Wednesday, February 4, 2026

[Reporter’s Notebook] Guarding Against Even a “0.8% Misjudgment”

Input
2026-02-03 18:35:27
Updated
2026-02-03 18:35:27
Choi Eun-sol, Social Affairs Desk
There are times when a mere 0.8% probability can completely destroy a person’s life. This is what happens in criminal trials on murder charges. In the courtroom, judges have no choice but to hand down stern decisions, and defendants must fight so that no sense of injustice remains.
According to a 2023 study by Lee Jung-won, a psychology professor at Hallym University, 6 out of 748 murder case rulings handed down between 2013 and 2020 were cases of erroneous judgment, where the lower court’s verdict of guilt or innocence was reversed by the final court. The ratio is only 0.8%, but some of those people were branded as “murderers” by lower courts and only narrowly cleared later. The study found that wrongful decisions at first instance, such as undervaluing the probative force of properly collected eyewitness statements and testimony, led to these errors.

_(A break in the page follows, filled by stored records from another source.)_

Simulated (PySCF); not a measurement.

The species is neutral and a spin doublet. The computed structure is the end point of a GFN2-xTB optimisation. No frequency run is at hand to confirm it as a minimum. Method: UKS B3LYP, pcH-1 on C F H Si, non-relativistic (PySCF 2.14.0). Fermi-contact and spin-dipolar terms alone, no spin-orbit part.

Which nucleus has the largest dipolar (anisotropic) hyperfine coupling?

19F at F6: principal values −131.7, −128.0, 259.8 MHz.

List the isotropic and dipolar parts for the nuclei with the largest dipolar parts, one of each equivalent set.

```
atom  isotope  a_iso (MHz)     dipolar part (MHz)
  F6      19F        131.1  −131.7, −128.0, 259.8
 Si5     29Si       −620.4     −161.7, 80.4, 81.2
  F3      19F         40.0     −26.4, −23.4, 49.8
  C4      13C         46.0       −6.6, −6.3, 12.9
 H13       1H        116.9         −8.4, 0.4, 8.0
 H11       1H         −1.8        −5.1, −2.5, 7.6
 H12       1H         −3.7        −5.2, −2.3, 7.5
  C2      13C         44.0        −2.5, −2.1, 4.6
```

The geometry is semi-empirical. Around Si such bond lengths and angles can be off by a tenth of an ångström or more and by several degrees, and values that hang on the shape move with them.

The weight of such “misjudgments” became real to me after I met Mr. Song, a party to the so-called Yeongwol Farmers’ Association murder case, last December. He had stood trial as the defendant in a 2004 murder case in Yeongwol, Gangwon Province, and in December last year the Supreme Court of Korea finally acquitted him, restoring his freedom after 20 years.
Mr. Song was on a family trip to his hometown when he became entangled in the case. He was identified as the culprit because he was wearing sandals similar to the footprints found at the scene. The trial court sentenced him to life imprisonment on that basis. However, after a new forensic examination on appeal, the judgment was overturned and he was found not guilty.
Mr. Song said that during the investigation and trial, the most painful thing was the gaze that took it for granted he was the “criminal.” His whereabouts at the time of the crime, possible motive, and other eyewitness statements were all insufficient to prove guilt, yet a single piece of circumstantial evidence—the “footprints”—overwhelmed every other consideration.
Even though his acquittal is now final, his life has already been left in ruins. Reinvestigations and search-and-seizure operations over more than 20 years, along with repeated summons for questioning and travel bans, made it impossible for him to live a normal life. Even after the not-guilty verdict, YouTube videos and news articles that portray him as the perpetrator remain online. Mr. Song said, “I don’t know if the mental damage from those 21 years can ever truly be compensated.”
“When in doubt, for the defendant.” This legal maxim, still often quoted today, remains valid. It is the fundamental principle of criminal trials that if reasonable doubt cannot be completely ruled out, the defendant must be acquitted.
For this principle to be more than a mere declaration, we must maintain a constant vigilance against the possibility of error in judgment, however small it may look in numbers—such as 0.8%. Because for someone, that 0.8% was their entire life.